Duong, Deborah Vakas
Voting Processes in Complex Adaptive Systems to Combine Perspectives of Disparate Social Simulations into a Coherent Picture
Duong, Deborah Vakas (Augustine Consulting/ US Army TRAC Monterey)
If computational social science is to find practical application in informing policy decisions and proportionately analyzing courses of action, then it will have to make progress in the area of composition of social models. Since a single simulation cannot hold a world of information, policy makers need to switch in and out modules in federations of simulations to test policies against all possible social environments. Voting processes as they occur in nature, both in the form of cognition in a human mind of disparate world views, and in the form of equilibria seeking coevolution of species, inform how to combine model results externally and deeply, respectively. These algorithms, which use the same principles of soft computation found in nature, enable any models to mesh together, even if they have different ontologies, or their data conflict, regardless of the degree they overlap. A whiteboard architecture in which models report in their own ontologies how other models may inform them and what they have to offer other models, is a framework for the arbitrary meshing of social models.

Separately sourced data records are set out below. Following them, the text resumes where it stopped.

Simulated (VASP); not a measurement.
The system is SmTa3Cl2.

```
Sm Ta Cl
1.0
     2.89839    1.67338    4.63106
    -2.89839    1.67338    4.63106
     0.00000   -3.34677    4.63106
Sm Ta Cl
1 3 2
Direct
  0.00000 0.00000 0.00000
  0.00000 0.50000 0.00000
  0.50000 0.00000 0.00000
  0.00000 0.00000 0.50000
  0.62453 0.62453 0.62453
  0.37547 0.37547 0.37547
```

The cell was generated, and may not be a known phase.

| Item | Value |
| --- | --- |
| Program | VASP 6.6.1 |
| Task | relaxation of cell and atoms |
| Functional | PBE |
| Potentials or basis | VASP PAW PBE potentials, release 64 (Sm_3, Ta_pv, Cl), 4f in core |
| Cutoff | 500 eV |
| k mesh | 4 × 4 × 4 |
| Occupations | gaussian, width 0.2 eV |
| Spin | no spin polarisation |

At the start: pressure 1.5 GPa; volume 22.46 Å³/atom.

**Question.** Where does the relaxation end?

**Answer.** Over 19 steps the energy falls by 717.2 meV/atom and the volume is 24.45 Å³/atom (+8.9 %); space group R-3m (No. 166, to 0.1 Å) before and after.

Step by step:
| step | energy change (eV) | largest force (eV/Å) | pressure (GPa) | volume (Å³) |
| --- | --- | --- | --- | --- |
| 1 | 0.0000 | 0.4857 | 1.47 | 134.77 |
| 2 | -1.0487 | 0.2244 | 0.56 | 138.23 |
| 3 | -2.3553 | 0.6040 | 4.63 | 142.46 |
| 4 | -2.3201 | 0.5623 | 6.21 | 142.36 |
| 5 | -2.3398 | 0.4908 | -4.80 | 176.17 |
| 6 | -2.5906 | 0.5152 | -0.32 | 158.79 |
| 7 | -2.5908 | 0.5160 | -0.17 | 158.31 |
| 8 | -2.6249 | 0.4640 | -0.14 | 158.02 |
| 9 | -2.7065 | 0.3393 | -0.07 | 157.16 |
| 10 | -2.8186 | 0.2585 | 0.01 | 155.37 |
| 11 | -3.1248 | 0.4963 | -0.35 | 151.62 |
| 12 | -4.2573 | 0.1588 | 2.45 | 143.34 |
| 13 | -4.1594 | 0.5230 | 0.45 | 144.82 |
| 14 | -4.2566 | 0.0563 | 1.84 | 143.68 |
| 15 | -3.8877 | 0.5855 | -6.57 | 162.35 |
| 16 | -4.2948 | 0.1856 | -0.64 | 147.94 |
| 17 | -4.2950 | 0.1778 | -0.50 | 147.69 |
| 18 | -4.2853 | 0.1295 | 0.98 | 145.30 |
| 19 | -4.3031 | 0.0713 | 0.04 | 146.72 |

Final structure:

Using Complex Adaptive Systems to Simulate Information Operations at the Department of Defense
Duong, Deborah Vakas (ACI Edge)
Irregular Warfare (IW), with its emphasis on social and cognitive phenomena such as population sentiment, is a major new focus of the Department of Defense (DoD). One of the most important classes of IW action is Information Operations (IO), the use of information to influence sentiment. With the DoD’s new focus on IW comes the new need to analyze and forecast the effects of IO actions on population sentiment. Analysts at the DoD traditionally use Modeling and Simulation to analyze and forecast the effects of conventional warfare’s actions on the outcome of wars, but IW and IO in particular are far more complex than conventional physics-based simulations. DoD analysts are in the early stages of looking for scientifically rigorous methods in the Modeling and Simulation of IO’s complex effects. This paper presents the state of IO modeling and simulation in the DoD, using examples from several computer models now being used, in these early stages of IW analysis. It discusses how the ideas of Complex Adaptive Systems (CAS) and threshold events in particular may be incorporated into IO modeling in order to increase its scientific rigor, fidelity, and validity.